How Alibaba Scaled Kubernetes to 10,000 Nodes: Key Optimizations and Lessons

Background

Alibaba migrated its production workloads to Kubernetes in 2018, eventually operating clusters with over 10,000 nodes and millions of containers to support major e‑commerce events such as the 2019 Tmall 618 promotion. The article focuses on the technical challenges of scaling Kubernetes and the engineering solutions applied.

Scale Estimation and Simulation

To anticipate bottlenecks, Alibaba estimated a 10k‑node cluster would host roughly 200 k pods and 1 M objects. Using Kubemark, they built a simulation platform where 200 containers each ran 50 Kubemark processes, emulating 10k kubelets. The simulation revealed pod‑scheduling latencies of up to 10 seconds and overall instability.

Observed Component Bottlenecks at 10k Nodes

etcd suffered severe read/write latency, frequent OOM, and storage limits.

API Server queries for pods/nodes incurred high latency and could cause etcd OOM.

Controllers experienced delayed state perception and minutes‑long recovery after crashes.

Scheduler latency and throughput were insufficient for peak traffic.

etcd Improvements

Three major versions of enhancements were introduced:

Version 1 moved etcd data to a Tair cluster, increasing capacity but adding operational complexity and weaker consistency.

Version 2 partitioned objects across multiple etcd clusters, reducing per‑cluster data volume.

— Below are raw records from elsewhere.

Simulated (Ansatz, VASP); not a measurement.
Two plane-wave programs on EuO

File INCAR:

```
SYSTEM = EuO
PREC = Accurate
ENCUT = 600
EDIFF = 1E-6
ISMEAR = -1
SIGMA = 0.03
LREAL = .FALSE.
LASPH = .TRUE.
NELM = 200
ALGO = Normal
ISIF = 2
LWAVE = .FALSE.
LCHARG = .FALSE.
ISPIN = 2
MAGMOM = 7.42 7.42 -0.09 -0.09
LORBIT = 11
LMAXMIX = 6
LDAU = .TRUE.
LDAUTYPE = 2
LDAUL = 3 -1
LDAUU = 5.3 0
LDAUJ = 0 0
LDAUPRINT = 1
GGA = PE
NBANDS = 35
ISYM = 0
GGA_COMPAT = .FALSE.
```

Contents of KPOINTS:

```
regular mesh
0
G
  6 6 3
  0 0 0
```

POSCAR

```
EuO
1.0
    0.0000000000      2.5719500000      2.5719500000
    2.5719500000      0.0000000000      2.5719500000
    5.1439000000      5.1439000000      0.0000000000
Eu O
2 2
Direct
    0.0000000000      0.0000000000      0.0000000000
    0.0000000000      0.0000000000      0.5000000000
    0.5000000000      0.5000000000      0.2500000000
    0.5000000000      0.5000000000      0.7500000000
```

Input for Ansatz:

Version 3 redesigned the bbolt page allocation algorithm using a segregated hashmap, achieving O(1) free‑page lookup and enabling etcd storage growth from the recommended 2 GB to 100 GB without noticeable latency increase. Additional features such as raft learners and fully concurrent reads were contributed upstream and landed in etcd 3.4.

API Server Improvements

Efficient Node Heartbeats

Kubelet originally sent a 15 KB heartbeat every 10 seconds, generating ~1 GB/min transaction logs in etcd and consuming >80% of API Server CPU. Alibaba adopted the built‑in Lease API to decouple heartbeat state from the node object, updating a lightweight Lease every 10 seconds and the node object only every 60 seconds. This reduced CPU load and transaction log volume, and the feature became default in Kubernetes 1.14.

API Server Load Balancing

During upgrades or node failures, traffic could concentrate on a single API Server, causing CPU spikes. Alibaba experimented with two load‑balancing patterns (LB in front of API Server vs. LB in front of kubelet) and found they did not fully solve the issue. Instead, they added server‑side overload protection: when CPU exceeds a threshold, the API Server returns 409 Too Many Requests and eventually closes connections. Clients back‑off or periodically rebuild connections, and upgrades use maxSurge=3 to smooth performance.

List‑Watch & Bookmark

The List‑Watch mechanism uses a global resourceVersion to track changes. When the server’s storage queue discards older entries, clients may receive a “too old version” error and must relist. Alibaba introduced a Watch bookmark that periodically updates the server’s version even without data changes, reducing unnecessary relists and cutting API Server restart sync time from minutes to a few seconds. This feature shipped in Kubernetes 1.15.

Cacher & Indexing

Direct queries to the API Server suffered from lack of indexing and large etcd reads. Alibaba designed a cache‑coordinated workflow: the API Server first obtains the current etcd version, waits for its Reflector to catch up, then serves the request from cache. By adding namespace‑node‑name indexes, describe‑node latency dropped from ~5 seconds to 0.3 seconds at ten‑thousand‑node scale, and other get‑operations saw order‑of‑magnitude speedups.

Controller Failover

Controllers handling millions of objects required minutes to recover after a restart. Alibaba implemented a hot‑standby informer that pre‑loads data, and the active controller voluntarily releases its leader lease during upgrade, allowing the standby to take over instantly. This reduced controller downtime to under 2 seconds and limited leader‑lease expiration to 15 seconds on unexpected failures, also benefiting the scheduler.

Customized Scheduler (Brief)

Although not fully detailed, two optimization ideas were shared:

Group pending pod requests into equivalence classes to batch predicate and priority evaluation.

Apply relaxed randomization: stop evaluating all nodes once a sufficient candidate set is found, trading exactness for speed.

Summary of Enhancements

Extended etcd capacity via sharding, storage separation, and a new bbolt page allocation algorithm, supporting massive clusters with a single etcd instance.

Implemented lightweight node heartbeats, improved HA API Server load distribution, added watch bookmarks, and introduced cache‑based indexing to eliminate List‑Watch bottlenecks.

Deployed hot‑standby controllers and schedulers, cutting failover time to seconds and improving overall availability.

Optimized the custom scheduler using equivalence‑class batching and randomization relaxation.

These combined improvements enabled Alibaba to run stable Kubernetes clusters with tens of thousands of nodes, successfully handling the 2019 Tmall 618 shopping festival.